For­saken friends

Brands of the past

Northwest Arkansas Democrat-Gazette - - VOICES - Mike Master­son Mike Master­son is a long­time Arkansas jour­nal­ist. Email him at mmas­ter­son@arkansason­line.com.

Like me, many read­ers grew up with fa­mil­iar busi­ness brands that ranged from F.W. Wool­worth’s to Lion Oil ser­vice sta­tions and, more re­cently, the de­funct Block­buster Video. I en­joyed spend­ing flirty, care­free evenings with teenage friends at the long-gone Fisher’s HiBoy in Har­ri­son.

Th­ese, as with so many busi­ness brands, are ex­am­ples of com­pa­nies that flour­ished for years only to fade rel­a­tively quickly from Amer­ica’s everyday life. Any­one else re­call be­ing cap­ti­vated as a child by the aroma of pop­corn at the lo­cal Ben Franklin? I even re­call its creaky wooden floor.

Re­mem­ber the orig­i­nal Com­paq per­sonal com­put­ers that merged with Hewlett-Packard in 2002? The “you’ll love it at Le­vitz” fur­ni­ture stores? How about West­ern Auto, Oklahoma Tire and Sup­ply, and Cir­cuit City (which folded in 2009) or the wildly pop­u­lar Mont­gomery Ward stores?

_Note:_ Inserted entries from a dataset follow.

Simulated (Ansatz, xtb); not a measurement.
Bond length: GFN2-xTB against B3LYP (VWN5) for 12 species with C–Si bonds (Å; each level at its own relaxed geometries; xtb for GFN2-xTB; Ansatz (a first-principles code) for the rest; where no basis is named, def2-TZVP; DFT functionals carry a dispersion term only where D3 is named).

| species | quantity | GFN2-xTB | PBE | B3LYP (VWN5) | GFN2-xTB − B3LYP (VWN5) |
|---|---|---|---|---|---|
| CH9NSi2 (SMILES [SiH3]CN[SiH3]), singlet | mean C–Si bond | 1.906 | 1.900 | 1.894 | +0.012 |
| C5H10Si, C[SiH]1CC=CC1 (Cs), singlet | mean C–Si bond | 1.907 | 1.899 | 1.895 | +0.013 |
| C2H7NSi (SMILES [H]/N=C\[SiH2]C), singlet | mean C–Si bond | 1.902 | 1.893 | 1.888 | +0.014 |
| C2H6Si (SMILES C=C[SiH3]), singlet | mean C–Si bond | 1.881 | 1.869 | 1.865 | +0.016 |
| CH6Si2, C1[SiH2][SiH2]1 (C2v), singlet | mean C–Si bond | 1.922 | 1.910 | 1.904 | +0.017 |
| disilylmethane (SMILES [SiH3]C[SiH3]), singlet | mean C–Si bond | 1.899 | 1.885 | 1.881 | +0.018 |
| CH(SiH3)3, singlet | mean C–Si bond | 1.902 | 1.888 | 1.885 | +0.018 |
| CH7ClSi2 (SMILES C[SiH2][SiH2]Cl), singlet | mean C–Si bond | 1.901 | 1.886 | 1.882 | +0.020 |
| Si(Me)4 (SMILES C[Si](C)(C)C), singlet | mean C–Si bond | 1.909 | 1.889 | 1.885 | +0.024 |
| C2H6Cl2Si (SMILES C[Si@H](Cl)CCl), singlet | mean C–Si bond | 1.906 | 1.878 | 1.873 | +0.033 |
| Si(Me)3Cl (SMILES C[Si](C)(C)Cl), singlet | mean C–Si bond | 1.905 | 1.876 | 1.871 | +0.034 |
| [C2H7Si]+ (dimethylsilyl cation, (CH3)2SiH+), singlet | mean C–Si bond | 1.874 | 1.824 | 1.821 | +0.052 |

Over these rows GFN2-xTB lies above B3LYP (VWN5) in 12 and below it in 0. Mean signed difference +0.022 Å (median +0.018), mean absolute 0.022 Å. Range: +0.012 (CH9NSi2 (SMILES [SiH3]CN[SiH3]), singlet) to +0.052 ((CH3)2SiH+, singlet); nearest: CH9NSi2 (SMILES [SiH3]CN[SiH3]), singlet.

Be­ing raised with th­ese lost brands in­stilled in me an emo­tional tie. I sus­pect other baby boomers feel like­wise.

But as with ev­ery­thing in this life­time, mar­ket forces blended with so­ci­etal trends change en­tire busi­ness land­scapes, es­pe­cially among brands that also must change.

We see such evo­lu­tion all around us, even to the mega shop­ping malls that for decades have been so pop­u­lar but to­day face enor­mous chal­lenges in re­cre­at­ing their rel­e­vance.

Many brand­ing changes over the past three decades stem from prover­bial lunkers de­vour­ing smaller keep­ers, as well as out­right busi­ness fail­ures. Such change in shop­ping pref­er­ences also comes at the hands of the In­ter­net along with our com­put­ers and cell phones, which make it sim­ple and con­ve­nient to shop and or­der on­line.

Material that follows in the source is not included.